Artist’s concept of the Parker Solar Probe spacecraft approaching the Sun. Launching in 2018, Parker Solar Probe is designed to provide new data on solar activity and make critical contributions to our ability to forecast major space-weather events that impact life on Earth. Image & Caption Credit: JHU-APL

Artist’s concept of the Parker Solar Probe spacecraft approaching the Sun. Launching in 2018, Parker Solar Probe is designed to provide new data on solar activity and make critical contributions to our ability to forecast major space-weather events that impact life on Earth. Image & Caption Credit: JHU-APL

KENNEDY SPACE CENTER, Fla. — NASA announced on Wednesday, July 18 that the launch of the agency’s Parker Solar Probe mission, which is designed to “touch” the Sun – had been delayed an additional two days. 

NASA provided the following reason as to why the flight had been delayed: Additional time was needed to evaluate the configuration of a cable clamp on the payload fairing. Teams have modified the configuration and encapsulation operations have continued.

A leak that had been discovered on the Delta IV Heavy rocket’s third stage purge ground support tubing has been repaired. This issue was discovered last week. 

NASA tapped United Launch Alliance’s Delta IV Heavy rocket to launch the probe from Cape Canaveral Air Force Station’s Space Launch Complex 37 in Florida.

If everything goes as it is currently planned, the Parker Solar Probe should help redefine the way we think of the Sun. Flying close to our parent star, the Parker Solar Probe is described by the space agency as “the first spacecraft to fly directly through the Sun’s corona…
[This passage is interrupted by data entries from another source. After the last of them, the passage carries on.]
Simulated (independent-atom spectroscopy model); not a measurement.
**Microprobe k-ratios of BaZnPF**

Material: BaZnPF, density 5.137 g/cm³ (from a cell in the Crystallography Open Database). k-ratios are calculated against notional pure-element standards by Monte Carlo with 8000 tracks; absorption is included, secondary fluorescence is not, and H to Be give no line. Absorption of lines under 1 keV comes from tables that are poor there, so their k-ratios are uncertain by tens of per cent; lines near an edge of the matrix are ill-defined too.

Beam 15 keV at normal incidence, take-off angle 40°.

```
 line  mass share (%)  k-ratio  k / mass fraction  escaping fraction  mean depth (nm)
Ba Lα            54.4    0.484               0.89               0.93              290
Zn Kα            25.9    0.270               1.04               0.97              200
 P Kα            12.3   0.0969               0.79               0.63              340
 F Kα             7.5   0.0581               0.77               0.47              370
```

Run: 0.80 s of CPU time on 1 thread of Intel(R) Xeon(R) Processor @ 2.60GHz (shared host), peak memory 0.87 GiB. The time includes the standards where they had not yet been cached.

The heat and radiation it will encounter, while dangerous, should provide scientists with a clearer understanding of  physics of stars like our Sun. Perhaps more importantly for the U.S’ crewed space aspirations as well as how the space environment impacts satellites orbiting our home world – this mission could provide a clearer understanding of how the Sun influences space “weather.”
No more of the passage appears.